My husband loves it when I try to dodge these questions. He always points out to people how "crazy" I am. Not for wanting to DO Ironman but for wanting to RACE Ironman. He tells them how I ran through five stress fractures trying make the U.S. Olympic Marathon trials. His favorite injury story to tell (incredulously) is how "she read" it would be too painful to run with a stress fracture -- and because "she could" still run 20 milers, "she just assumed" it wasn't a stress fracture. He calls it obsessive compulsive disorder. I call it determination.
So, then, where DOES it end? Is this a rhetorical question? Have I gone way over the limits of normal goal-oriented behavior? Maybe the question(s) should be this: how does one know when determination progresses to an obsession/compulsion? and if it does, how do you undo it before it results in permanent damage (or, in my case, injury from overtraining)?
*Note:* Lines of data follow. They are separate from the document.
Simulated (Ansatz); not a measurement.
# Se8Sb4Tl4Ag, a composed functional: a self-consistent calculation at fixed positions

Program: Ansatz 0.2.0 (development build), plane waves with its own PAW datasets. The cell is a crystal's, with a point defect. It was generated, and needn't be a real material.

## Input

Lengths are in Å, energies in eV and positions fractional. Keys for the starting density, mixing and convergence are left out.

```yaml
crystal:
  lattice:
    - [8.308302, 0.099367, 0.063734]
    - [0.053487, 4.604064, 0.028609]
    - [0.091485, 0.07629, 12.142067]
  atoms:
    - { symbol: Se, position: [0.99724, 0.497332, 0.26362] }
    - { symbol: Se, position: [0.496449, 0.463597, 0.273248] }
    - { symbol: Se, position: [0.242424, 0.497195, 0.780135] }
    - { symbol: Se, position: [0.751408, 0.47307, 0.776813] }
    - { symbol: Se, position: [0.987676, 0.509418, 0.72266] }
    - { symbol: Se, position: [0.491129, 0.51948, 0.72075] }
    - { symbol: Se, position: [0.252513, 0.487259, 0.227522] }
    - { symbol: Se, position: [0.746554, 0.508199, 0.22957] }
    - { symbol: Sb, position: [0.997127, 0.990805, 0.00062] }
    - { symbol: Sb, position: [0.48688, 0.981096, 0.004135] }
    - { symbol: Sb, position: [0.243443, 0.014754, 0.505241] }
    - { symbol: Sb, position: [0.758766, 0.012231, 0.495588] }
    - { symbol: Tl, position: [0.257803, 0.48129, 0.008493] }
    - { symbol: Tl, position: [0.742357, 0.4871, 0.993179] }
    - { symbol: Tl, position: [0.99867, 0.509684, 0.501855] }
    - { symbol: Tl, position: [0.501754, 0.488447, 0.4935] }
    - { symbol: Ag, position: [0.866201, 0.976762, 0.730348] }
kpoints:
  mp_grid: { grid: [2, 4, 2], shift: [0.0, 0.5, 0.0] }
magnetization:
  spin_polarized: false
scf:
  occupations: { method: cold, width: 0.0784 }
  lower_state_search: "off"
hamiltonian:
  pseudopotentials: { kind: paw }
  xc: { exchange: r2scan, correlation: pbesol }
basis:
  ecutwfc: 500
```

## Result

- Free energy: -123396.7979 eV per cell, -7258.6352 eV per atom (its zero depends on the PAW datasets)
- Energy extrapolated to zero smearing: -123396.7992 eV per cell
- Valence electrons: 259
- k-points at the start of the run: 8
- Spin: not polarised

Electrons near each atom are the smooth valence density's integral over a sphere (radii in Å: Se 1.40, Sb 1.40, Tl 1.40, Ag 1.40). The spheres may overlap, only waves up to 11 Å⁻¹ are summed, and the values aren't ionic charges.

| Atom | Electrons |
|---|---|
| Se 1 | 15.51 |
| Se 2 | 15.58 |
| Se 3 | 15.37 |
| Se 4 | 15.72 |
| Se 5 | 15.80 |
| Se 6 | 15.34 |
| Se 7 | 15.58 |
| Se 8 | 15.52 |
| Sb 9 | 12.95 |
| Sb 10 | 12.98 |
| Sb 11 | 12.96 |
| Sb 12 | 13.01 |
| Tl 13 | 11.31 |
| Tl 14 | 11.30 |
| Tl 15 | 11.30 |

I've given this almost a week's worth of thought and my conclusion is that I haven't figured it out yet. I used to think it would "end" when I had the perfect race. Maybe that's MY way of not answering the question. Maybe races like Ironman exist as the direct result of people thinking and behaving the same way I do. Maybe the reason I do it, and will continue to do it, is because it's the only way I have ever been able to distinguish myself as an individual. Ironman is "what I do" because I'm useless at everything else. In that case, it may "end" when I find something that I'm good at. Or with the next disaster.